Sheriff J.C. Van Pelt and County Solicitor Harry Thompson
Everyone knew it was coming. The 18th Amendment had been voted into existence, and the Volstead Act became law on January 17, 1920. Most people simply referred to it as “Prohibition.”
The new law changed a lot of things that hadn’t been considered before. To enforce the new law that prohibited the production, importation, transportation, and sale of alcoholic beverages, a lot more officers would have to be hired. Before Prohibition, about 1500 agents were employed by the federal government. At its height, 20,000 were employed in 1923 to track down and close illegal distilleries, guard the borders against illegal importation, and battle organized crime.
Another spinoff was the underground world that suddenly became very lucrative. Being a member of organized crime, or “the mob,” suddenly became very, very lucrative. It was a new world in the United States.
In Escambia County, officers and agents were consumed with hunting down illegal stills, and arresting their entrepreneurs. From 1918-1933, the Pensacola News Journal recorded 2673 entries of “liquor arrest.”

But the News Journal’s June 16, 1919, editorial scathed Sheriff J.C. Van Pelt and County Solicitor Harry Thompson for making only a “lukewarm” effort to enforce the prohibition regulations. The editorial read that it is easy to get drunk and even easier to get something to get drunk with. Both men came back at the editor, defending their efforts.
Despite their arguments, the sheriff and the attorney were found by the governor to be guilty of such claims, and maybe more. Florida Governor Sidney Catts, the only person who can remove a sitting sheriff in Florida, entered into the argument.
Governor Catts was described in the newspaper as “a one-eyed, red-headed teetotaling Baptist minister.” He was elected on the pro-prohibition ticket. It was said that he didn’t like likker or people who drank it.
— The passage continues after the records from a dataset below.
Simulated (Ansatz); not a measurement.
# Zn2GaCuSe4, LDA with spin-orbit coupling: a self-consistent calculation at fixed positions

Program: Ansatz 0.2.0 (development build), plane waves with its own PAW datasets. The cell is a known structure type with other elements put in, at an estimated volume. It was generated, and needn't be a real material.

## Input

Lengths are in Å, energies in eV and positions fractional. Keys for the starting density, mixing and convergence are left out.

A report was issued on November 5, 1919, that John English and John O’Donovan were arrested for using their automobiles to receive and transport liquor. It looked like Van Pelt and Thompson were doing their job…maybe.
Or maybe not. Less than a month later, on December 1, 1919, Governor Catts removed the sheriff and the solicitor from office after it was discovered that they were themselves involved in illegal liquor operations.
Not the kind of side job a sheriff should engage in.